The Business of Screenwriting

It is. A business. It can be a big business. If you want to be a screenwriter and you want to succeed, you need to be creative, be able to write great stories, and understand the business end of things.

This week, a screenwriter touched base with a question. He had a script that a producer said she loved. Loved. And she’d like to option it and move forward, but… she was too busy with other projects to take it on right now.

My immediate thought was, “This is the nicest Pass ever.” Not fair to the writer, but a nice Pass.

Why? Because I think that anytime they don’t actually give you a contract to sign it’s a 100% Pass. You should think that, too. It will save you a LOT of grief.

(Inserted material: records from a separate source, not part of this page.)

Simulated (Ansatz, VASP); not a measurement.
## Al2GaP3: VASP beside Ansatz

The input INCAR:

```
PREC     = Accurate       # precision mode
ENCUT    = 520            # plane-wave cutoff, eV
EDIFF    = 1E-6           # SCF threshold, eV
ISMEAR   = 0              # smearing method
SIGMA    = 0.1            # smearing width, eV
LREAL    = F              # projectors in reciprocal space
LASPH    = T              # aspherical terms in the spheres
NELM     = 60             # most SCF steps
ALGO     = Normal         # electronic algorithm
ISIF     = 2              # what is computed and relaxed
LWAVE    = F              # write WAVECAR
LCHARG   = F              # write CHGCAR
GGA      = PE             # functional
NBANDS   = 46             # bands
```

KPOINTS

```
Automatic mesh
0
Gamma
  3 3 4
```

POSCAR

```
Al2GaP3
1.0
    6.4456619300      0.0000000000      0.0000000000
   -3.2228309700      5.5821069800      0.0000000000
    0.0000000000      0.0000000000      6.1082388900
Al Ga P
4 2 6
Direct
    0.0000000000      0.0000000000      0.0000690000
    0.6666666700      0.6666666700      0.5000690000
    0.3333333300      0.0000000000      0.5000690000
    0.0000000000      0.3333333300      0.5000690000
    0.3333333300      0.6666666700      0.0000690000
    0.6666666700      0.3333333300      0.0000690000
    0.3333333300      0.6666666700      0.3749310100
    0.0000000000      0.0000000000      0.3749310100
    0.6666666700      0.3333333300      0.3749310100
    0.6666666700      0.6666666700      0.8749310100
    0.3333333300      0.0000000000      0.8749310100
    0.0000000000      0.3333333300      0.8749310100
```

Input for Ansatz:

That said, the writer in question said the producer left him with the impression that she would come back at an unspecified later date and option the script from him. So for the point of this exercise, we’re going to buy this.

His question was, “Should I put my script away and wait for her to come back to me?” My well thought out answer was, “Are you out of your frigging mind?” NO. NO. And if that’s wasn’t clear enough. NO.

Here’s where I go back to my car example. You have a car you own. You want to sell it. A buyer comes and says, “I LOVE the car and I want to buy it, but I’m busy for the next six months, so if you don’t show it to anyone in that time and save it for me, I’ll come back and buy it. But don’t contact me or ask about it.” You gonna put that car in the garage and forget about selling it now? Only if you’re terminally stupid.

You as a writer and businessperson need to do what’s best for you and your business. That means you get that script right back out there and if this producer wants to buy it at a later date, she has to take her chances it’s still available.

You certainly don’t put it away in hopes the producer might come back. I can promise you, PROMISE YOU, that the same producer wouldn’t do anything close to this for you. No producer would.

Screenwriters sometimes forget that they are just like any other business trying to sell a commodity. You built/created something and now you want to sell it. That’s the whole idea, unless you want to make it yourself.

You are in the BUSINESS of screenwriting. You network to sell yourself as a writer and your scripts. You query. You work to get a manager or agent. To SELL your product. Not to give it away or take a bad deal because you’re desperate to have anyone make your script into a film or TV show at any cost.

Without a business mindset, you are a pigeon, waiting to be plucked by people in this industry who would love for all writers to think they are betting from a weaker hand. That the writer is in a perpetual subservient position in any negotiation or deal and should be grateful for anything they get. This happens all the time to writers who are fearful and desperate and buy this crap. Writers who don’t realize that they need to treat their work like a business and deal with it that way. Without the emotion that often gets in the way.

If you’re a good writer, you possess a valuable skill. If everyone could do it, there wouldn’t be a demand for good writers. There is. Good writers who understand what they have and treat it like the business it is.

Be confident in yourself and your business. If you have producers who want to talk about your work, it’s because they see value in it, and if you’re good enough to have that happen to you, you belong in that room with them. Not dealing from a weakened position because you’re fearful of them. I’m not saying you make demands that are unreasonable, but you act like you belong there and you’re ready to conduct fair and equitable business.

This goes for agents and managers, too. There is no need to feel you're in a weak position when dealing with them either. As a writer you’d don’t work for a manager or an agent, you work with them, like a businessperson.

It takes a while for most writers to get to this place. Every successful writer is there. Every one of them. They know their business is to think of great stories and write them down. A semi-rare commodity. And one that is valued. If you don’t think that way, start to. Learn to value yourself and what you have and build treat your writing as a business. You'll be amazed at how liberating it is.